CNBC - Patti Domm - 28 April 2017
- First quarter GDP grew at 0.7 percent, but the weakness is seen as temporary.
- Inflation picked up in line with expectations but it is at the Fed's target rate.
- Economists say the Federal Reserve should move ahead with interest rate hikes.
First quarter growth slipped to the weakest quarterly pace in three years, but inflation and wages picked up, signaling the Fed will press ahead with interest rate hikes.
Growth in gross domestic product was reported at a seasonally adjusted 0.7 percent, below the 1.2 percent in the Thomson Reuters consensus forecast. It was also below the CNBC/Moody's Analytics Rapid Update tracking rate, updated Thursday to just 0.8 percent, the same as first quarter last year.
But the rate of inflation, measured by the personal consumption expenditures price index, rose at a rate of 2.4 percent, the biggest jump since 2011.
Peter Boockvar, chief market analyst with Lindsey Group, points out that the employment cost index, another early indicator for inflation, also rose 0.8 percent quarter over quarter, 0.2 point more than expected.
"This brings the [year-over-year] gain to 2.4 percent which is the best in two years. Specifically, private sector wages and salaries were up by 2.6 percent [year over year] which matches a two-year high. Bottom line, the ever elusive evidence of rising wages might finally be peaking its head above water," Bookvar wrote in a note to clients.
There were some troubling signs in the GDP report but economists are so far writing them off as temporary and expect a bounce back in the second quarter. The report does follow a string of weaker-than-expected reports, including CPI, jobs and retail sales.
"The Q1 conundrum strikes again. It's not a good number. The swing factor tends to be net exports, and inventories once again were mixed, but detracted from growth overall. Consumer spending was a lot weaker," said Ward McCarthy, chief financial economist at Jefferies.
The report shows the impact of a sharp cutback in purchases of autos and durable goods. Consumer spending rose just 0.3 percent, the weakest since 2009, but it follows several strong quarters.
"We've been here before on Q1. Looking at the detail of consumer spending, it's not going to be repeated in Q2. It's primarily durables. ... You had fourth quarter consumer durable spending up 11.4 percent. In Q1, it was down 2.5 percent," McCarthy said.
First quarter growth has a track record of being weak, and economists say the government is working to straighten out the quirks that have plagued its calculations for at least two decades. There were also some specific factors at play, such as very warm weather in January and February but winter storms in March.

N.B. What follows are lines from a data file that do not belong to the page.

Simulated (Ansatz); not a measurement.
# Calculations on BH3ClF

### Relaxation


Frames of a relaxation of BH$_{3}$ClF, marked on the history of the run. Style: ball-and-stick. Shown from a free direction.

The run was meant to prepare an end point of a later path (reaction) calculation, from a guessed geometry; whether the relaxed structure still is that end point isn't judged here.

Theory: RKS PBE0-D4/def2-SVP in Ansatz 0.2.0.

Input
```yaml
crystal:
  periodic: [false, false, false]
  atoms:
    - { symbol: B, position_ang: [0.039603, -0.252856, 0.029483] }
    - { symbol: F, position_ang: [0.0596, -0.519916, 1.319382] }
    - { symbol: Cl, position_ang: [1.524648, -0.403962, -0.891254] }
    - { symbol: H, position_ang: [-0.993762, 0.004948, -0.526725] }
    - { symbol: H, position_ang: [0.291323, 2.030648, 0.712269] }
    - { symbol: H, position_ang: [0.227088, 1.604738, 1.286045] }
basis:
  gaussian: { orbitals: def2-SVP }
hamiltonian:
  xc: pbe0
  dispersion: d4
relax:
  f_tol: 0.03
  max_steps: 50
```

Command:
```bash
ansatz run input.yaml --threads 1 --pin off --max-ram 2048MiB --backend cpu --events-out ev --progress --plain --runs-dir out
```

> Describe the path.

"The inflation numbers accelerated, but they still remain moderate. It supports the contention that the Fed is attaining its objective on the inflation side," said McCarthy. The Fed has targeted 2 percent inflation. McCarthy said the report suggest the Fed should continue on its rate hiking path. It has forecast two more rate hikes this year, though it is not expected to raise rates when it meets next week.
The concern would be if growth remained sluggish, but the Fed were forced to move ahead with rate hikes because of rising inflation. Economists, however, see an improvement in the second quarter, with some forecasting growth at 3 percent or higher.
Stocks opened higher Friday but slipped into slightly negative territory. Treasurys were weaker, and yields, which move inversely to prices, were higher.
In a positive sign, business spending picked up on long-term projects. Nonresidential fixed investment grew at 9.4 percent, the largest gain since 2013.